Significance. If the reusability and cross-platform claims hold, Ufil could reduce redundant engineering effort in infrastructure localization research by supplying a common, modular pipeline that accommodates heterogeneous sensors and executes identically in simulation and hardware. The open-source release with documentation and examples, together with concrete accuracy and latency numbers obtained in two distinct environments, provides a verifiable starting point for further component-level improvements.

major comments (2)
  1. [Evaluation] Evaluation section: the reported RMSE and latency figures are given as single mean values without accompanying standard deviations, number of independent runs, or statistical tests. This weakens the robustness claim for lane-level accuracy and sub-100 ms performance, especially given the modest vehicle counts (423 in simulation, 355 in testbed).
  2. [Framework and Evaluation] Framework description and evaluation: while the paper asserts that the standardized object model and reusable components enable integration “without reimplementing the pipeline,” no quantitative evidence (e.g., lines of code changed or time required) is supplied for adding a fourth sensor modality or porting to a new application. This leaves the weakest assumption untested.
minor comments (3)
  1. [Abstract and Introduction] Abstract and §1: several acronyms (CAM, CPM Lab, ETSI ITS-G5) appear before their first definitions; add a short acronym table or inline expansions on first use.
  2. [Implementation] The manuscript would benefit from a short table comparing the three input modalities (message format, update rate, typical noise characteristics) to clarify how the standardized object model normalizes them.
  3. [Evaluation] Figure captions and axis labels in the results plots should explicitly state the number of vehicles or time windows used for each RMSE and latency statistic.

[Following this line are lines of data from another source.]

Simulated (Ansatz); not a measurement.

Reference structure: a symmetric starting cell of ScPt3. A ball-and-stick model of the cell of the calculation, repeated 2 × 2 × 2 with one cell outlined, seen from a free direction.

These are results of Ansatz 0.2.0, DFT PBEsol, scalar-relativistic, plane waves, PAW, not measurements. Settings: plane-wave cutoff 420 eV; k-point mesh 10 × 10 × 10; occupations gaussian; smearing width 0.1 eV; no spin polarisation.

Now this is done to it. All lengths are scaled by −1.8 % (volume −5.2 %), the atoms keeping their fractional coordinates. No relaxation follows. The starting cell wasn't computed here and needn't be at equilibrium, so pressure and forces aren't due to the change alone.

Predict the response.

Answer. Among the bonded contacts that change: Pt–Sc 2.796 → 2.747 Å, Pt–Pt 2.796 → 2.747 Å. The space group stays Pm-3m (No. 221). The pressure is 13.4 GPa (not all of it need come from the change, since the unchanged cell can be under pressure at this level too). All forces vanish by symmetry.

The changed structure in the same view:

Simulated Author's Rebuttal

2 responses · 1 unresolved

We thank the referee for the positive evaluation and recommendation for minor revision. We address the major comments point by point below.

read point-by-point responses
  1. Referee: [Evaluation] Evaluation section: the reported RMSE and latency figures are given as single mean values without accompanying standard deviations, number of independent runs, or statistical tests. This weakens the robustness claim for lane-level accuracy and sub-100 ms performance, especially given the modest vehicle counts (423 in simulation, 355 in testbed).

    Authors: We appreciate this observation. The reported mean RMSE and latency values are computed over all vehicles in the single execution of the three-lane highway scenario in each environment (423 vehicles in CARLA, 355 in CPM Lab). We performed no multiple independent runs or statistical tests, as the evaluation focus was on demonstrating cross-platform operation of the unified pipeline rather than statistical properties of the tracking algorithm. In the revised manuscript we will explicitly note the single-run nature of the experiments, restate the vehicle counts, and qualify the robustness claims to reflect that these results establish feasibility across simulation and hardware. revision: yes

  2. Referee: [Framework and Evaluation] Framework description and evaluation: while the paper asserts that the standardized object model and reusable components enable integration “without reimplementing the pipeline,” no quantitative evidence (e.g., lines of code changed or time required) is supplied for adding a fourth sensor modality or porting to a new application. This leaves the weakest assumption untested.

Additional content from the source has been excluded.